SInce you know hot water is making it to the 2nd floor, there are pretty much two possibilties. One, as TPE suggested, is that you have a thermostatic shower valve that's not working -- or even a mixer valve that isn't opening on the hot-water side. The other is that the shower is on a separate hot-water feed line from the sinks, and that this line is kinked, or has a cut-off valve somewhere that is shut or jammed (or is just letting a trickle of hot water through.

I fear that without being on-site none of us can tell what your plumbing "map" is. My usual advice is to ask your friends who they have used and recommend for plumbing work, and explain in the same detail as you did here what's wrong.

  • Okay, I think I know what you're saying. I guess I'm just trying to figure out if this is something the plumber could have missed when he was putting everything back together. Basically I don't want to pay any more money if it's something they messed up. I will give them a call. – EllBee Feb 2 '17 at 19:15

If you are sure you are waiting long enough for the hot water to get there, it may be an issue with the mixing valve for the shower. With water it either flows where you ask for or it does not, so if you are getting some hot water, then the piping should not be the issue but likely the valve itself.
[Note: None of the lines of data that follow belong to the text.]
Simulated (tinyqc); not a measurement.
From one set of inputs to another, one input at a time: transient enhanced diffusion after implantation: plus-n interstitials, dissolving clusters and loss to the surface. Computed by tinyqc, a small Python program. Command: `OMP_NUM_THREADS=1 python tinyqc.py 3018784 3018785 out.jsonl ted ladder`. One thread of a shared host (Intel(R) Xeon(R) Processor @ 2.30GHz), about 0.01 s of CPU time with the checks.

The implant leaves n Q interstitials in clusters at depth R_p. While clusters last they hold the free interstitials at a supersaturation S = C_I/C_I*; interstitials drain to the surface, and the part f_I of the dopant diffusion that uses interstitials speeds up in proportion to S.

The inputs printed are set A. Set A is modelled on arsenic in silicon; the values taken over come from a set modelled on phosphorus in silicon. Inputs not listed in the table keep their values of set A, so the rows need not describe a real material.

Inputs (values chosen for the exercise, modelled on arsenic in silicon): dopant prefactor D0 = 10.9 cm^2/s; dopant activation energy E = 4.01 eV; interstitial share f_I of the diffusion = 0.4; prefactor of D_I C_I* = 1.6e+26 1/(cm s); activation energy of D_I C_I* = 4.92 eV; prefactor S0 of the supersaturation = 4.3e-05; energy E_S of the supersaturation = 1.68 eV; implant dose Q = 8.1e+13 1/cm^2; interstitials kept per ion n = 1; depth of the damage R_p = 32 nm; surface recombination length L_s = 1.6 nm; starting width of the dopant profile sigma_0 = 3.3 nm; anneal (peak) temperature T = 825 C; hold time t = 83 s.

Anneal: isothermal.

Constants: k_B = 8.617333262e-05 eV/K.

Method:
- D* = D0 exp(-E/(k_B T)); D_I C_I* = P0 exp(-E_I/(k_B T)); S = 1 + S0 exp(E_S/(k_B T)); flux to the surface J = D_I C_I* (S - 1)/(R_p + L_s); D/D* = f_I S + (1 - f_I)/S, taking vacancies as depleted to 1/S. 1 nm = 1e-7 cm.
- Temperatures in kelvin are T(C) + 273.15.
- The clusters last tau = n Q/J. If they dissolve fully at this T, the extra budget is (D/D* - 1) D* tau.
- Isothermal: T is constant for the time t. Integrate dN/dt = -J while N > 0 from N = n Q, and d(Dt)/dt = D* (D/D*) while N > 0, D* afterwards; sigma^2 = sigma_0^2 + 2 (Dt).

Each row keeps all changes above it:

  • Yes, I definitely sat there with my foot under it for about a half hour and it got slightly warm, but never hot, and then it eventually got cold. So do you think if I just paid somebody $1,100 and they were replacing stuff in the wall, it could be something they did or did not do? – EllBee Feb 2 '17 at 4:47

Another potential problem besides a theromostatic valve is an anti scalding valve. This would be attached to the pipe behind the shower, and is designed to prevent the water from getting over a certain temperature. I've had them fail from mineral buildup where they would only allow cold water to pass through.


This is something your plumber should catch. If you paid for his service and he said it was fixd call him back to have him fix it right. If it's the shower valve he should be able to identify that problem very easily. You tell by takeing trim ring off. Run the fixture. Feel hot inlet with finger after running for minutes. If hot problem with the shower valve. If only warm. Other problem.